Condition for doubly non-negative matrices to be completely positive

Question

Consider a doubly non-negative matrix $A$ of order $n$. $A$ is completely positive if and only if $A$ can be factorized into $BB^{T}$ where all entries in $B$ are non-negative. $B$ is $n\times k$. The smallest possible value of $k$ is the cp-rank of $A$. If $r$ is the rank of $A$ then $k\geq r$. Consider such a factorization of $A$ where $k>r$. Now viewing $A$ as a gram matrix, each row of $B$ is a $k$-dimensional vector and so we have a set of $n$ vectors in the non-negative orthant of $R^k$ where $k>n$ (assuming $A$ is full rank). An alternative way of looking at gram matrix $A$ is in terms of the $n$ vectors in $R^r$. These vectors need not lie in the non-negative orthant of $R^r$ though they are within $90^{\circ}$ of each other. So can we say that a doubly non-negative matrix is completely positive if and only if the $n$ vectors making up the gram matrix lie in the non-negative orthant of some space of dimension $\geq r$, even $>n$?

Answer 1

If I understand correctly, the anser is yes. A completely positive $n\times n$ matrix can always be viewed as the gram matrix of some vectors in the nonnegative orthant of some $R^k$ and vice versa. The smallest such $k$ is another way of defining the cp-rank.

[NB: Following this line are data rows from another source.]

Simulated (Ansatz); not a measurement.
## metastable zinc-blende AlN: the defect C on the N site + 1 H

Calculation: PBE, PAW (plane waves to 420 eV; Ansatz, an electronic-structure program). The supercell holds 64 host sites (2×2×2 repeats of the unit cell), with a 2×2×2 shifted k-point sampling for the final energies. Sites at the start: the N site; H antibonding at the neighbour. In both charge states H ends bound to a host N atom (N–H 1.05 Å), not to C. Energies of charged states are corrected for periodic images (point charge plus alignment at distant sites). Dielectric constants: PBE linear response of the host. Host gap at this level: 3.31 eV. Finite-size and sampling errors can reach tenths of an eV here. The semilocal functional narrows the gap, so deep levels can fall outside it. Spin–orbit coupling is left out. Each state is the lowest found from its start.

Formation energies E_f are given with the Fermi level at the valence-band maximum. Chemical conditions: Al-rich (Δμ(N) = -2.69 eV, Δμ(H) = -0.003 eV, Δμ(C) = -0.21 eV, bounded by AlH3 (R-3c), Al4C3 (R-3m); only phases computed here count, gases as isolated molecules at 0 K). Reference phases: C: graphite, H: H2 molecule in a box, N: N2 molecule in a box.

The existence of an $n\times n$ matrix $A$ whose cp-rank strictly exceeds $n$ means that in general to view $A$ as the gram matrix of nonnegative vectors we may need to consider these vectors in a space of dimension $>n$. Of course, we may always view $A$ as a gram matrix of vectors in $R^n$. However, there may be no way to simultaneously rotate these all into the nonnegative orthant, even though there would be a way if we looked at $A$ as a gram matrix of vectors in a higher-dimensional space.

Caratheodory's theorem gives an easy quadratic upper bound on the cp-rank in terms of $n$. There is a tight quadratic bound on the cp-rank in terms of the rank in a paper of Barioli and Berman, but I am not familiar with the details.